At the heart of this debate lies the narrative of equality. UP, by design, is open to all, from the submission of grades to entrance exams. On paper, everything looks fair, given that all applicants experienced this at the peak of stress for a senior high school student: exams and thesis.

Those who pass are assumed to be intelligent, hardworking and deserving. That is why students from the middle class often defend themselves, saying, “We earned our slots like everyone else.” In a technical sense, they did. The competition was the same, the exam was the same, and the requirements were the same. In theory, everyone had an equal chance.

But was it really equal?

The truth is, not all students begin at the same starting line. Some are equipped with review centers, shelves of books, and parents who can afford to shield them from life’s harshest struggles—and there is nothing inherently wrong with that. Others walk into the exam room with nothing but knowledge from their previous classes, self-study sessions squeezed between part-time jobs, and a heart full of desperate hope. To pretend these two students competed under the same conditions is to ignore the reality of privilege.

Students commute by jeep, making their way each day toward opportunities and a better future.

And so, the real problem lies not in individual students, but in the system itself. Yet if you knowingly benefit from that broken system—if you take the slot of someone with fewer opportunities while you have the privilege to choose other schools—how are you any different from the corrupt politicians you so eagerly criticize, the very ones who exploit the less fortunate with empty promises to stay in power?

This is where the dilemma begins. When a wealthy student secures a slot, they do so with the comfort of knowing that if UP rejects them, they could still enroll in another top private university. For underprivileged students, however, UP is not just one option among many. It is often their only option. Beyond prestige, admission is survival. While other state universities offer free tuition, they continue to face the stereotype of being lesser than the Big Four. Hence, students chasing stability see UP as their only bridge sturdy enough to carry their families towards a life they have long been denied.
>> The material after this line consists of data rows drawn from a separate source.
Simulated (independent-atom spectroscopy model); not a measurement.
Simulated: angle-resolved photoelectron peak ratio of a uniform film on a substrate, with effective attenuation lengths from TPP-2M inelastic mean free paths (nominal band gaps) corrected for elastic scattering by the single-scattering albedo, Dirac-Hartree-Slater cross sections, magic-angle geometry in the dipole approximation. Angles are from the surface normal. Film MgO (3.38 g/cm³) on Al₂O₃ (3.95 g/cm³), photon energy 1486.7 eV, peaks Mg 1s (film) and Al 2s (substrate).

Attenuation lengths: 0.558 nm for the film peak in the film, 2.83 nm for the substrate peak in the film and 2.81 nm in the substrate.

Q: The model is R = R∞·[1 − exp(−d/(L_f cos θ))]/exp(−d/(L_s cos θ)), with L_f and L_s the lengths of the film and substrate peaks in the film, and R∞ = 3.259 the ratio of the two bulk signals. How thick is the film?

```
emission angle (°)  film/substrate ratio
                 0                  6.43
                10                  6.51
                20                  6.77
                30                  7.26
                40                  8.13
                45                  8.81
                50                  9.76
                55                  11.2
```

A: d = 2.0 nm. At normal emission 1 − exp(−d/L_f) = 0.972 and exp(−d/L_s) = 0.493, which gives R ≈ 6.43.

For some students, UP is just one of their options. For those not so privileged, it’s their only choice — and that’s why they deserve it more.

I think of this whenever I am asked why I refuse to apply for academic scholarships, even though my grades could qualify. My parents had enrolled me in a private school since preschool. It was not as prestigious as Ateneo, Poveda, or other big names, but still, it was a private school. When college applications came, I asked my parents if they could afford tuition at one of the Big Four universities. We do not live in subdivisions or carry generational wealth, so I knew the cost would be much higher compared to a smaller private school near our city.

My parents’ answer was simple: they could manage—not with full savings for all four years, but by working on it year by year. Their words brought me comfort. Our resources were not overflowing, yet they stretched far enough to keep doors open for me. The same doors that, for others, remained locked behind walls of steel, or were never built at all. That difference, the simple presence of an open door, was not just convenient but privileged.

A student studies alone on campus, quietly preparing and reflecting on the journey toward opportunity. 

To be honest, I sometimes imagine what life would be like if I became a scholar. If tuition were free, we could use the funds to travel, perhaps visit Japan or Thailand on holiday, or invest in other important things like expanding a business or building family savings. But each time that thought tempts me, I return to my parents’ answer. The security of options they worked so hard to give me is the very reason I cannot, in good conscience, take a slot meant for someone who has none.

Still, let us say a wealthy student truly dreams of UP, the culture, the activism, the identity it shapes. Then, at the very least, there must be sensitivity. The question has never been only about who passes through the gates, but about how they choose to walk once inside.

UP is not merely an institution of learning. It is a community forged in struggle. Parading wealth in such a space reveals cruelty beyond tone-deafness. It is to mock the resilience that UP students embody. This is why equality cannot simply mean “same exam, same process.” Equality also demands humility. It demands that those with privilege recognize their advantage and act within a community built for those with less.

So yes, everyone deserves a slot in UP, even the burgis. That, after all, is what equality should mean. But equality without sensitivity is an empty shell. If you insist on entering a space designed as a lifeline for many underprivileged students, then you must also bear the responsibility of respect and solidarity.

And if you cannot understand that equality demands these things, then the problem is not only the system. Perhaps it is also you.